Putting the finishing touches on my bedroom, and it feeling like a place to belong.

Being warm and cozy in my new house.

Running into a friend at my new credit union.

Eating a meal and drinking coffee at the same place almost every day I've been in town since I arrived.

Watching the rain fall outside, listening to moody music and it being perfect.

These things, seemingly so simple, are also so comforting. They lift me up, confirm in my soul that this is where I belong right now. I have been welcomed to this new city with everything good that I could have asked for. I am once again assured that my life is in my capable, eager hands. And I can do with it whatever I please.

Sunday, March 13, 2011

home is where the heart is

a little bit of sun
a little bit of rain
a little bit of love
a little bit of pain

a smile from a friend
a tear from my eye
a heart on the mend
a dove in the sky

find me in the forest
climbing in the trees
lose me in the city
wind to whipping breeze

on the move once more
through fields and mountains roam
settle in again
make me feel at home

Tuesday, March 1, 2011

Reading Between the Lines

In February, I received this letter from the New York City Teaching Fellows:

Dear Christine,

Thank you for your continued interest in the NYC Teaching Fellows program. At this time, your candidacy for the June 2011 program remains under review. Because of uncertainty about the hiring needs for next school year, we are deferring most acceptance decisions until we have more information that enables us to better project the need for new Teaching Fellows.

Although we are unable to provide you with a final notification at this time, please be aware that we have already rejected many applicants, and you are part of a select group of candidates being strongly considered for our program. Candidates held in this priority group are not ranked. As such, we cannot predict our ability to offer you a Fellowship. We expect to provide you with a final decision by this spring.

We are impressed by your background and desire to close the achievement gap in New York City, and thank you in advance for your patience as we make our acceptance decisions. If you have any additional questions about the Fellowship, please do not hesitate to contact us at fellows@schools.nyc.gov.

Sincerely,
Signature
Vicki Bernstein, Executive Director
Teacher Recruitment and Quality


I kind of saw this coming.

In short, the people in control of the money don't believe education is worth the expense.

But our nation is under extreme duress. How is education NOT the answer? Isn't educating the next generation the perfect solution? Someone please explain to me what is going on here.

Tuesday, February 15, 2011

Grand Canyon Religion

As I watched my first sunset over the Grand Canyon, and absorbed the fading rainbow-colored sky above the giant abyss, I couldn't help but feel that this is how a sky is supposed to look.

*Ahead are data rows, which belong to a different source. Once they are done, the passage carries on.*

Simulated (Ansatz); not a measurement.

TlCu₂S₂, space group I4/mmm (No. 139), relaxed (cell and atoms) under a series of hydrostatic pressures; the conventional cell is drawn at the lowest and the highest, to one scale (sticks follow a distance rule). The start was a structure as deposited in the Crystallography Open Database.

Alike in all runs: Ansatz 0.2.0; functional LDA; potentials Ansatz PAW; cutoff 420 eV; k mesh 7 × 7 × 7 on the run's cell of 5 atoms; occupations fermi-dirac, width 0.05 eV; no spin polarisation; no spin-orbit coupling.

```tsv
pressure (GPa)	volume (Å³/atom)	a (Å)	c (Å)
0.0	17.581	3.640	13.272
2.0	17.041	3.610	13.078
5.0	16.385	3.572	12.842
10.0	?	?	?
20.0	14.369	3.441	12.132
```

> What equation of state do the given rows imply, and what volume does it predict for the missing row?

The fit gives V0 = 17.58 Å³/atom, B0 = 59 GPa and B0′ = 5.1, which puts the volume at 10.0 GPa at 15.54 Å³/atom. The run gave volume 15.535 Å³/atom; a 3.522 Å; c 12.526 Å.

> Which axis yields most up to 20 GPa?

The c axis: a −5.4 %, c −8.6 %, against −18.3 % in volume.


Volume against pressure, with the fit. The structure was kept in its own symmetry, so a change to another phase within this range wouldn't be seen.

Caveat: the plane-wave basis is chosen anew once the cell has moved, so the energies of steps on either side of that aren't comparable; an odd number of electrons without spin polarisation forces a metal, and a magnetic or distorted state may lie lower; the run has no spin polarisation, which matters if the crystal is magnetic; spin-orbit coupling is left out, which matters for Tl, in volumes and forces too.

This natural skyline, its golden horizon, its multi-colored mirror, the anticipation of navy darkness and the shadowy rocks below me were so grounding, yet so spiritual. Yes, the experience was religious. A number of different Native American tribes call the area of the Grand Canyon their home, and I can imagine the multitude of beliefs they hold about it. It is a sacred place. It lifted up my heart. It wrapped me in its enormity.

The next day, as I hiked 3 miles into the canyon, and dropped 2,040 feet, I only wanted to keep going. The Colorado River beckoned me onward. I had to whisper to it that I would return. I felt it nodding back in understanding.

Nothing could have prepared me for my first visit to this world wonder. And nothing can truly describe what I felt and what I remember. I can only go back again in search of more. Come with me.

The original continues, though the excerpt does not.